A Win for Pennsylvania's New Governor

Many of us have been waiting to see just how new PA Governor Tom Wolf lands on the charter vs. public school issue.

In PA, it is very much a versus issue-- charters and public schools are in competition for the exact same tax dollars, making it a zero sum game, and every student who leaves a public school for a charter represents a loss in revenue far in excess of the actual reduction in costs for the district.

Nowhere has this been more evident than in Philadelphia, where charters have made themselves fat by sucking the blood from the city school system. This process has been facilitated by the nature of the district itself-- Philadelphia was one of the first large city school systems to be stripped of any semblance of democracy, its voters disempowered and its school board replaced by the School Reform Commission, a group of five political appointees who are appointed by either the governor or the mayor and who have the power to make charter operators' big green dreams come true.

The SRC has occasionally employed tactics that include the flat out illegal move of unilaterally changing the teacher contract. But even the SRC had started to notice that charters are part of their problem. 

So has the new governor, who requested that SRC not approve any new charters in this go-round because the Philly schools can't afford to be bled any more. Twenty-seven were up for consideration, with PA GOP legislators lobbying for a large number. The SRC went ahead and okayed five.

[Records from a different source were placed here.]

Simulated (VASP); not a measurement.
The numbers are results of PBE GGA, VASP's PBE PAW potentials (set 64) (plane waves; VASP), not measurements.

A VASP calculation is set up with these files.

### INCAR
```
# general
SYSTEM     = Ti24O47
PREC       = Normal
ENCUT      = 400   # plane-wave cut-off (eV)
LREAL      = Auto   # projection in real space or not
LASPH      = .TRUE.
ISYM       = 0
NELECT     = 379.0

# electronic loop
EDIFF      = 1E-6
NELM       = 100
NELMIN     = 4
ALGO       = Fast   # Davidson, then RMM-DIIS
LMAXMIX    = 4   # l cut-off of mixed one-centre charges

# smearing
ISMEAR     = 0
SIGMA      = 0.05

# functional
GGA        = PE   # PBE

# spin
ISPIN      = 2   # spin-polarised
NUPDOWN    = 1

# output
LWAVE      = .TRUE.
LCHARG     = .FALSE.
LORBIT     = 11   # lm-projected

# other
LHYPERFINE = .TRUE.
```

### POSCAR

And so late Sunday, word came out that Wolf has replaced Bill Green, the former chair of the SRC, with Marjorie Neff, a retired principal and only member of the SRC to vote no on all five charters.

Green is going to take his dis-appointment to court. It's not clear how he would win that suit (the chair of the SRC is appointed by the governor), and he still gets to serve on the board.

But at the very least, Wolf, who has strong ties to the charter school community back in his native York, PA, has at least made a statement other than, "Line up charter operators-- it's Christmas!" which unfortunately has been the official position of the past few PA governors.

Early reports suggest that his budget proposal (to be announced later today) will include a boost of state funding for public schools and increased charter oversight (increased charter oversight has been proposed in PA before, but coupled with increased charter profitability, so we'll see). I am still watching and waiting, but this certainly doesn't look like a bad sign.